But the protests of residents here and in Colorado are yet another reason only some 55 sites on the government's list of 1,200 most contaminated sites have been cleaned up.
While everyone, it seems, favors cleaning up the environment, they don't want the process to result in hazardous debris deposited in their backyards.
For Mr. Norris, the choice was clear. His ranch lies in an area under development and is a quarter-mile from an underground water supply, he says. "Colorado Springs and Pueblo will someday be a strip city," he adds. "We don't need a hazardous-waste site, because it's just going to ruin land values in this area."
But the need to transport the sediment was equally clear to John Lyons, an attorney for the Environmental Protection Agency in San Francisco.
Richmond Harbor, where the DDT had settled, is bordered by a low-income community whose residents fish in the harbor and consume their catches. The presence of DDT, a pesticide banned by the government in 1973, he says, posed "an unacceptable risk to them; it's at unsafe levels."
THE pesticide originated from a now dormant production facility. Its presence in the soil is considered hazardous to humans because it is stored in increased amounts as it makes its way up the food chain. The contaminated dirt contains up to 30 parts per million of DDT, an amount that makes it a hazardous waste under California law, but not under less-stringent federal or state statutes in the West, including Arizona.

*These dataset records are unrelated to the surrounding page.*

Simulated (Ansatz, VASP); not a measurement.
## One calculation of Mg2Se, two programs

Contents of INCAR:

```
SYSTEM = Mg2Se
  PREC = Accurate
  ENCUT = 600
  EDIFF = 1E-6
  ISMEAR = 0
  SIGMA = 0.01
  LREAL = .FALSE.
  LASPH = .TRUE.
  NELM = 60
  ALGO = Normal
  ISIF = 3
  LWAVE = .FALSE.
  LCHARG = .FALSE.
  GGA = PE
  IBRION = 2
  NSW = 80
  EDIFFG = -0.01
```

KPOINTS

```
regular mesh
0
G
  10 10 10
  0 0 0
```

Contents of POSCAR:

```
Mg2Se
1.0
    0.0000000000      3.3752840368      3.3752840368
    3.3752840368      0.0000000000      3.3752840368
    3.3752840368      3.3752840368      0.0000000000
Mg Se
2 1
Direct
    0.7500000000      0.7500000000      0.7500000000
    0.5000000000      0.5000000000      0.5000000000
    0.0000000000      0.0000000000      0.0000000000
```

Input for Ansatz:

Officials of Waste Management Inc., a private firm that has a $10 million contract to dispose of the soil in its Mobile landfill, estimate it would cost $16 to $40 more per ton to send it to a hazardous-waste site in California than to Arizona.
The first of several shipments of soil from the San Francisco Bay area made their way by rail to Mobile last week where they were met by protesters, including Greenpeace USA representatives.
Waste Management says the soil poses no danger to anyone, and that its facilities are well-equipped to store the dirt safely.
Meanwhile, Greenpeace spokesman Bradley Angel agrees with the EPA on the need to remove the soil from Richmond Harbor, but objects to selection of the landfill at Mobile, calling it "environmental racism." The disposal, he says, targets those least likely to resist - a neighborhood with a relatively high number of low-income, minority residents who have little political clout.
Environmentalists in the past have chided the state for not enacting tougher laws to keep hazardous wastes out. A law was proposed six years ago when ENSCO, an Arkansas firm, sought to build a hazardous-waste incinerator near Mobile. The state bought out the firm's $44 million investment, halting the project. But Arizona's legislature failed to pass the law.
"It's unfortunate that folks are upset about the choice of locations," says Mr. Lyons, adding the San Francisco spill posed a far more hazardous situation to residents there than the transported dirt ever will to Arizonans.